#metabrainz

/

      • reosarevok
        So you did manage to break MB after all!
      • Good job
      • alfie
        :D
      • CallerNo6
        IIUC that means that you get to keep both pieces.
      • reosarevok
        I mean, some of us break stuff all the time, but breaking stuff in your first day is a strong start
      • As long as you keep reporting it, go and break as much as you manage! ;)
      • alfie
        :D that's my job!
      • alastairp
        kartikgupta0909: right. passing from the server to the client is an interesting task
      • kartikgupta0909
        are we using json for the low level data or switching to something else?
      • alastairp
        currently we get items from the database for the model processing step one at a time: https://github.com/metabrainz/acousticbrainz-se...
      • I'm interested in changing this so that we load 100 at a time or so, which should be much faster
      • but we still need to make a decision on how to transmit the data
      • ideally we should use the result of your investigation on data types
      • did you finish writing a report of each of the types and their sizes/conversion times?
      • kartikgupta0909
        I think for now we can continue with json, in future if we change our minds we can add an externial deserialisation script.

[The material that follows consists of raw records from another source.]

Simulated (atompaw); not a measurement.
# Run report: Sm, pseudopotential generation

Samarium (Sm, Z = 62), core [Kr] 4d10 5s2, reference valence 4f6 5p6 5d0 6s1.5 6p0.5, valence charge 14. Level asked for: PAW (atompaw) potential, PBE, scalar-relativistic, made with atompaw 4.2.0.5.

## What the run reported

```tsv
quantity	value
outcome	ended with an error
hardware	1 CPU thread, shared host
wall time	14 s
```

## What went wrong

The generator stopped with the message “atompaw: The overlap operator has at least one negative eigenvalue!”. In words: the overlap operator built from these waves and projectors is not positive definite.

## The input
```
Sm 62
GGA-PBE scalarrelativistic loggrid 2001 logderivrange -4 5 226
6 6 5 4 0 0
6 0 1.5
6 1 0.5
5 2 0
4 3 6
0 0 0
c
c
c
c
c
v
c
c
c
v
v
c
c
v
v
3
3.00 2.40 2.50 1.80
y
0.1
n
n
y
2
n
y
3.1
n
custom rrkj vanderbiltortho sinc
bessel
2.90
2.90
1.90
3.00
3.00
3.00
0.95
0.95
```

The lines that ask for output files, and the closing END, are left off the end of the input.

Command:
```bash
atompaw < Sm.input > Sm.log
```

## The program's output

      • I didnt write the report was waiting for your comment on the ticket.
      • could you have a look at the data I have posted on the ticket and let me know if its fine
      • and I ll make the report
      • alastairp
        did you see the comment that Ulrich made?
      • other than that, what you've done looks good. You should start to write that up. It can just be a markdown file in the same repository that you were using for the code
      • yes, we can continue using json for now anyway
      • for me, the next question is how we move the data. We could have the client make a single request for all of the data, and the server loads it from the database, compresses it, and sends it back
      • MBJenkins
        Yippee, build fixed!
      • Project musicbrainz-server_master build #508: FIXED in 19 min: https://ci.metabrainz.org/job/musicbrainz-serve...
      • alastairp
        but I think for a large dataset (say 1000 items) this will leave the http connection open for a long time
      • kartikgupta0909
        yes, i would suggest that too
      • yes it would
      • alastairp
        then we need to think about what to do if the connection is broken, etc. how do we continue?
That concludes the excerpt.